My favorite nun recipe was “Oven-Roasted Marinated Vegetables” (page 32). I did not have great hopes for this recipe, with its roasted zucchini, yellow squash, bell peppers, and onions, since a previous attempt at roasting these summery ingredients had just yielded a pan of limp and wimpy vegetables. But somehow Maria’s recipe worked and the final result was very ratatouille-like. Chunking instead of slicing the vegetables left with them with some integrity after roasting, but the real key to this recipe’s success was the jar of sun dried tomatoes: fresh or canned tomatoes would have led to mushier vegetables, and the flavor of sun dried tomatoes cannot be beat. I especially enjoyed leftovers on top of Jackie O’s rosemary potatoes. [Go to the recipe.]

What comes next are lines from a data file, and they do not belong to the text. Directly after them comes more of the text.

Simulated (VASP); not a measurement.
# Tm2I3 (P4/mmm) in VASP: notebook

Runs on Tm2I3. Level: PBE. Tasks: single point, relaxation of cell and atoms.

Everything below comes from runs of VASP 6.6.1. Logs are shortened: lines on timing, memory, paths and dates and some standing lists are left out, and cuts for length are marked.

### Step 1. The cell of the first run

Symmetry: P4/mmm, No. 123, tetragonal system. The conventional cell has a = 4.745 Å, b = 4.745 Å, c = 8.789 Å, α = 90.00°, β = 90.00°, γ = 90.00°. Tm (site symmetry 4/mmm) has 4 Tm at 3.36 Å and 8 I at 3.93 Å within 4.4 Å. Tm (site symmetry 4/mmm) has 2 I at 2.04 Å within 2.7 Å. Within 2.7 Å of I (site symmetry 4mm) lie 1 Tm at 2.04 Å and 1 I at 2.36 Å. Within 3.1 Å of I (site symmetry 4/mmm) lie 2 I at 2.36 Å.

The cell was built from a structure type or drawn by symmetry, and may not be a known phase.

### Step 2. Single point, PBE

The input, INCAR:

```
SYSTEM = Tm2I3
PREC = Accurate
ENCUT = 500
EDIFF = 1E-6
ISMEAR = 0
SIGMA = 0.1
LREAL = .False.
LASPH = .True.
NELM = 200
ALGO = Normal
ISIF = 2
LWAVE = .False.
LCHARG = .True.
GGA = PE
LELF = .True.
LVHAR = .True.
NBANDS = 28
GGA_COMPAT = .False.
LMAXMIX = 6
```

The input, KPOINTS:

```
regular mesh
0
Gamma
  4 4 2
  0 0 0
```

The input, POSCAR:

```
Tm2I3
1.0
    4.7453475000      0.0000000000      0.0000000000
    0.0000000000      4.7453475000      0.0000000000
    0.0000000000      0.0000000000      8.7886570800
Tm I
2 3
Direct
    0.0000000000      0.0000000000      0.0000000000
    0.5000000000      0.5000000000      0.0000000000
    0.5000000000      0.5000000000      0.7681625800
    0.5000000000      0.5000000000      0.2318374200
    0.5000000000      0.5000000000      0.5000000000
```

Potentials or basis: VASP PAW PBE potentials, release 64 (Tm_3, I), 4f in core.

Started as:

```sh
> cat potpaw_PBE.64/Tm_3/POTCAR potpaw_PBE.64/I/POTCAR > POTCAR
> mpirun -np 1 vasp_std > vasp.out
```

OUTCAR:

The dish that our guests seemed to like the most was “Zucchini Torte” (page 81). I was attracted to this recipe since it seemed similar to one of my favorites, Yotam Ottolenghi’s cauliflower cake, as indeed it was. The recipe is for a quick bread packed with enough zucchini and cheese that its bread-like aspects are overwhelmed. I served this torte with sriracha mayonnaise. Maria suggests garnishing with fresh fruit, which I cannot imagine.
Of the three books featured in this post, I found the most to like in The Convent Cook. Perhaps it is no accident that it is only Maria Tisdall, not the firefighters and not Marta Sgubin, who is professionally trained.
Tomato Tomato Tart
Adapted from Marta Sgubin and Nancy Nicholas, Cooking for Madam
2 cups flour
11 tablespoons butter
1 onion, finely chopped
3 pounds fresh tomatoes
1⁄4 cup fresh basil leaves
1 large tomato (about 1 pound), sliced
8 ounces ricotta, preferably homemade, sliced
2 tablespoons butter, melted
Put the flour, salt, and butter, cut into chunks, in the bowl of your food processor and pulse until the butter is less than pea sized. Add the water and pulse until the dough comes together. You may have to add more water; I usually do. This can all be done by hand also. Flatten the dough into a disc, and, if you have time, let it rest for an hour or so. It will stiffen up in the refrigerator, so I prefer to leave the dough resting on the kitchen counter.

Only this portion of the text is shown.